This is because California state law forbids pre-emptively killing cougars. From 1907 to 1963, the state paid a bounty for dead lions. But in 1972, California banned hunting the big cats; and, in 1990, voters made them a "specially protected species." Now, authorities can kill a lion only after it has demonstrated it is a safety threat, and private citizens can kill one only (with a special permit) after it has damaged property or livestock.
This lion coddling comes with a price. "Prior to 1986," DFG reported in its Outdoor California magazine, "there was very little concern for public safety threats from lions. Although historic records reported fatal attacks on humans in 1890 and 1909, no further attacks occurred until March 1986. That year a lion seriously injured a young girl visiting an Orange County park."

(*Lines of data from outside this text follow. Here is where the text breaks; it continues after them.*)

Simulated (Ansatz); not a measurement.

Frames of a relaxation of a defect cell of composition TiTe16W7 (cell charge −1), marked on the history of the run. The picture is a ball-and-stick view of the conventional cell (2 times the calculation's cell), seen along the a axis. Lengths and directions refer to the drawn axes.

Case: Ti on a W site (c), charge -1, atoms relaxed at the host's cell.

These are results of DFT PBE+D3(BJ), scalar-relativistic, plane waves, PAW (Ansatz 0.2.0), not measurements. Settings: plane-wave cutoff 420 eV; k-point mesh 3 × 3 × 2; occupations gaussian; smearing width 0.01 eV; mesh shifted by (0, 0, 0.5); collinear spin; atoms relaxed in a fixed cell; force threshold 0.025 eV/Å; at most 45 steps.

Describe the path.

This January, a lion killed one mountain biker and wounded another in separate incidents at an Orange County wilderness park. A few days later, a study released by U.C. Davis said there had been six mountain lion attacks and two deaths in California in the previous 10 years. Meanwhile, reported mountain lion incidents proliferate along California's coast -- from a golfer being stalked in San Diego County, to children being warned in posh Marin that a lion was sighted near their school.
When Californians hunted lions, lions didn't hunt them. Now man and beast are switching roles.
Nothing more starkly exemplifies how environmentalist ideology has turned upside down the way man views his relationship with nature. When Americans first went west, we unabashedly went to conquer the wild things and bring them under our dominion. Now we aren't sure if this is our land or theirs.